Opel CEO Says Troubled Automaker Will Rebuild Image in Germany

Opel/Vauxhall CEO and GM Europe President Nick Reilly says the company plans to act quickly to rebuild its damaged image in Germany, the company’s home market. Reilly says, “We need to rebuild the image in Germany. We will need to do something significant to get the confidence back.”

Initially, Opel plans to win back customers by rolling out a few new incentives like the “loyalty bonus,” which is designed to convince the millions of Opel owners in Germany to consider buying the brand again when it’s time for a new vehicle purchase. Reilly says this and other plans will be rolled out quickly.

The situation now is that one out of every eight cars on German roads is an Opel, but of the new cars being sold now, only one in 13 is an Opel. The automaker sees this gap as its opportunity to gain sales.

Opel spokesman Stefan Weinmann said, “We clearly have the potential to regain many of our past customers, and we are fine-tuning dedicated commercial actions.”

In a plan that is not unlike the scrappage programs of late, the automaker would offer current Opel owners a 2,500 euro ($3,092) incentive to trade in their used Opels for new ones. The company isn’t sharing details of the program, but a source familiar with it said that the supervisory board of Opel discussed plans last week. The source also mentioned that the plan “will be costly and will take time to show significant results.”

Reilly said he believes that it may take as long as four or five years to return the company to where it once was. In an interview with Sueddeutsche Zeitung, he said, “Image can be destroyed quickly, but it takes a long time to rebuild.”

There has been a disproportionately large drop in sales in Germany compared to the rest of Europe. Even though Opel’s new Astra compact is now in showrooms, five month sales in Germany were down 41%. Reilly says this is in part due to the end of the German scrappage program. Opel was also damaged by an unsuccessful attempt to secure 1 billion euros in German state aid, and it has announced that the majority of the 8,300 jobs that will be cut are in its home market.

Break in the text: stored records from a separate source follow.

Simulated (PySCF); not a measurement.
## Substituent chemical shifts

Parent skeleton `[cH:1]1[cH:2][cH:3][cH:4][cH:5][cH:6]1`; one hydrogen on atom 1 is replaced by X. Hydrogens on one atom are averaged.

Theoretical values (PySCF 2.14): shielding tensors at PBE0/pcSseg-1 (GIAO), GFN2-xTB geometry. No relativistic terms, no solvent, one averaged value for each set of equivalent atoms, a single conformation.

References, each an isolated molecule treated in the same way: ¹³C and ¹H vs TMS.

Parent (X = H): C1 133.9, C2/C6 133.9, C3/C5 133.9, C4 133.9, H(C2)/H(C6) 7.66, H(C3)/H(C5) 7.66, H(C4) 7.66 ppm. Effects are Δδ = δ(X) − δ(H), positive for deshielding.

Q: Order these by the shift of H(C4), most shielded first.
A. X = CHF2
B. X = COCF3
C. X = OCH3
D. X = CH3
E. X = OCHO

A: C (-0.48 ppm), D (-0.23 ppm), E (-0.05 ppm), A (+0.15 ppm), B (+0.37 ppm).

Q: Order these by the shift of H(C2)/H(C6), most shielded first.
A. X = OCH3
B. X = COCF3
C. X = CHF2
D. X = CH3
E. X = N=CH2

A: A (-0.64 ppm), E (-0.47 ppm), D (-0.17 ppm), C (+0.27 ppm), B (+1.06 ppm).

The president Opel’s European dealership association, Jaap Timmer, says that he believes Opel’s image can be rebuilt. “Opel’s customers were initially confused but now are beginning to appreciate the fact that GM will restructure the company without German taxpayer money.”

According to the trade publication Autohaus PulsSchlag, Opel is now offering the deepest discounts of any automaker in Germany. Opel dealers averaged 12.8% in discounts off of list price, overtaking the 12.4% offered by Fiat, which is usually the leader in incentive programs in Germany.

A spokesman from Opel said that the survey of dealers is not a true representation of Opel’s sales activities. He feels the company is acting more conservatively than that, and said, “You’ve got to be careful in a market that’s not really there. We are not scaling back, but we’re not being really aggressive either. In a year following the end of scrappage schemes, offering incentives is like putting money in the waste basket.”

In addition to repairing its image, Opel will be making deep cuts in European production as part of a five-year, 11 billion euro restructuring plan. Capacity will be reduced by 20%, and 8,300 jobs in Europe will be cut. Some analysts wonder if these reductions are enough.

One Frankfurt-based analyst whose name was withheld due to company policy commented, “Opel/Vauxhall’s main problem in Germany is the same problem it has Europewide: overcapacity. It’s an issue it has not solved yet.”